On a losing spree, Cong finds itself at the crossroads

After yet another round of electoral defeats, the Congress finds itself at the crossroads on the path it has to pursue in the future.

The recent statements by senior leaders such as P Chidambaram, Digivijay Singh or even Hansraj Bharadwaj reflect the confusion within the demoralised party preparing for another set of tough elections.

In the midst of a series of defeats, Congress vice president Rahul Gandhi appears to have focussed on his long term goal of rebuilding the party organisation.

Senior leaders argue that there have never been serious attempts to strengthen the party since the assassination of former prime minister Rajiv Gandhi in 1991. Rahul has picked up the gauntlet and shown determination to fulfil his father’s dream of restoring the Congress to its past glory.
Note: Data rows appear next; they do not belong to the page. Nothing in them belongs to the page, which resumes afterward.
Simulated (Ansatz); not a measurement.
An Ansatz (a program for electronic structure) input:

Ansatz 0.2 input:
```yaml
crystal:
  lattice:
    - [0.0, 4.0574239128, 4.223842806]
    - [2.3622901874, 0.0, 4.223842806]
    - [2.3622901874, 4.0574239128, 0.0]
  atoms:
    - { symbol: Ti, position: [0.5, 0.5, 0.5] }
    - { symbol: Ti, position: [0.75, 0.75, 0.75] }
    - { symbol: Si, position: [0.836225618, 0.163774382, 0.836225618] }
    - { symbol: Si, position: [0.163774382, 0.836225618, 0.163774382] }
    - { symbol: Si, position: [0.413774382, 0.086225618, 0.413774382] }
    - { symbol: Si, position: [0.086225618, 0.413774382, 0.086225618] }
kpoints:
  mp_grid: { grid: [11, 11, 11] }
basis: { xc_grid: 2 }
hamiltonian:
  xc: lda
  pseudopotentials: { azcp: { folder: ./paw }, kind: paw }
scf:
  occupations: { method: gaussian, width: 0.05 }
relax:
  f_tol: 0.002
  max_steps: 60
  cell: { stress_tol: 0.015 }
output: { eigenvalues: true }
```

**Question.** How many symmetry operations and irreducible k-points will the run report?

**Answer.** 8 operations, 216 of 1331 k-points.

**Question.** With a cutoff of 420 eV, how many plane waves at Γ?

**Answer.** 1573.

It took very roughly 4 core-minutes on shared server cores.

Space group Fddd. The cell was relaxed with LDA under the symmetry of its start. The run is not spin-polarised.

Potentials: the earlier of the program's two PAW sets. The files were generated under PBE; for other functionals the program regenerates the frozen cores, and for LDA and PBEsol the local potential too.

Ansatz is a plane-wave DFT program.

However, not many of the present set of top leaders have the luxury that 44-year-old Rahul has. A majority of leaders occupying key party positions today, do not see active political role for themselves beyond the next five or 10 years.

It is their desire to remain relevant that drives them to suggest alternative routes for revival of the Congress.

AICC General Secretary Digvijay Singh was first off the block suggesting the Congress leadership to reach out to Nationalist Congress Party chief Sharad Pawar and Trinamool Congress with merger offers.

A merger with the splinter groups of the party is seen as one way of strengthening the party in regions where it is weak.

A section of the leaders believes that this could be a way of countering the aggressive BJP which is spreading its roots far and wide. However, such an approach needs to be coupled with encouraging strong regional leaders and decentralisation of the decision making process in the party.

Another option before the party is to strike tactical alliances with regional players in states where it has minimal presence. Uttar Pradesh, Bihar, Jharkhand are the battle ground states where the Congress has minimal presence.

It could strike alliances with regional outfits and work towards building the organisation simultaneously. Such alliances could take the party to power, though riding piggyback on regional outfits.

The BJP had adopted a similar approach by aligning with the JD (U) in Bihar, Shiv Sena in Maharashtra, Akali Dal in Punjab and a clutch of smaller outfits in Tamil Nadu and Uttar Pradesh.

The BJP has severed ties with the JD (U) and Shiv Sena after registering a better winning rate in the assembly elections than its once senior partners. In Maharashtra, it won almost double the seats than the Shiv Sena and formed the government earlier this month.

At present, the party appears divided on the course it wants to pursue. Leaders close to Rahul say he is single-minded in his approach to rebuild the organisation in the long term and is working to a plan.

On the other hand, the Congress tried out a grand alliance with JD (U) and RJD against Modi in the byelections in Bihar. The experiment paid good results and is being replicated in neighbouring Jharkhand.

JD regrouping

In the meanwhile, the erstwhile Janata Dal has begun efforts to re-group under the leadership of former Bihar CM Nitish Kumar.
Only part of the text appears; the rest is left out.